In most forms of agriculture, spring is a welcome time of regeneration and rebirth. Lambs are born, fruit trees blossom, days start earlier and the sun shines longer. But for a viticulturist it brings a fresh set of headaches, especially in cooler climates like the South Island of New Zealand.
For Mark Ludemann, viticulturist at Lawson’s Dry Hills in Marlborough, it can be a time of 4am starts and often sleepless nights. Mark is responsible for overseeing the company’s vineyards in the Awatere and Waihopai Valleys, Rarangi, Ben Morven and also those closer to Blenheim. So as spring approaches and the vineyards come to life, Mark certainly has his hands full. There’s the ever-present threat of frosts, all at a time when extreme weather conditions can do the greatest damage. “The vineyards in the valleys are most prone to spring frosts,” Mark explained. In 2018, bud burst began with the Chardonnay vines in the 2nd week of September, but as a cold blast blew in from the south during mid October, Mark was feeling nervous.

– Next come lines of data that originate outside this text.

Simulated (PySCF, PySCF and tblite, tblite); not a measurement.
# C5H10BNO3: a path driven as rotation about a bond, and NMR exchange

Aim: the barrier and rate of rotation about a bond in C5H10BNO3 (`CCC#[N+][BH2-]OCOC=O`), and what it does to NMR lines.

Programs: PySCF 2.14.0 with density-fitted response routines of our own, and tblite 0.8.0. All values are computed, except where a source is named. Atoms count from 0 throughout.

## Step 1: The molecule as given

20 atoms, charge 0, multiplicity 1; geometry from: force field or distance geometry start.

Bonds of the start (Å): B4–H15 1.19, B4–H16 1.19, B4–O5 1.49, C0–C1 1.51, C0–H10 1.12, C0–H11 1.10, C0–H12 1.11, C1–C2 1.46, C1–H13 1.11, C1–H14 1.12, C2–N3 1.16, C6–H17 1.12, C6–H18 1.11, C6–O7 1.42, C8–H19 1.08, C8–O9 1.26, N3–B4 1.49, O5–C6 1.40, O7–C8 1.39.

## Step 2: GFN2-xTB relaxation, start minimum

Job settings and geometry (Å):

Frosts threaten to kill off the delicate spring buds reducing grape yields and can also affect the vine’s foliage which is vital for photosynthesis. So anything a Marlborough wine producer can do to minimise the impact of frost will pay off at harvest time. For centuries, European grape growers have used various forms of heating like oil-burning ‘smudge pots’ to increase temperatures at ground level. In modern times, however, large frost fans and even helicopters have proven to be more effective.
Lawson’s Dry Hills’ vineyards are equipped with frost fans which move warmer air down to ground level, which helps prevent moisture on the vines from freezing. Towering around 10 metres in the air and equipped with large aeroplane-sized propellers, frost fans are much like rescue helicopters when it come to protecting grape vines.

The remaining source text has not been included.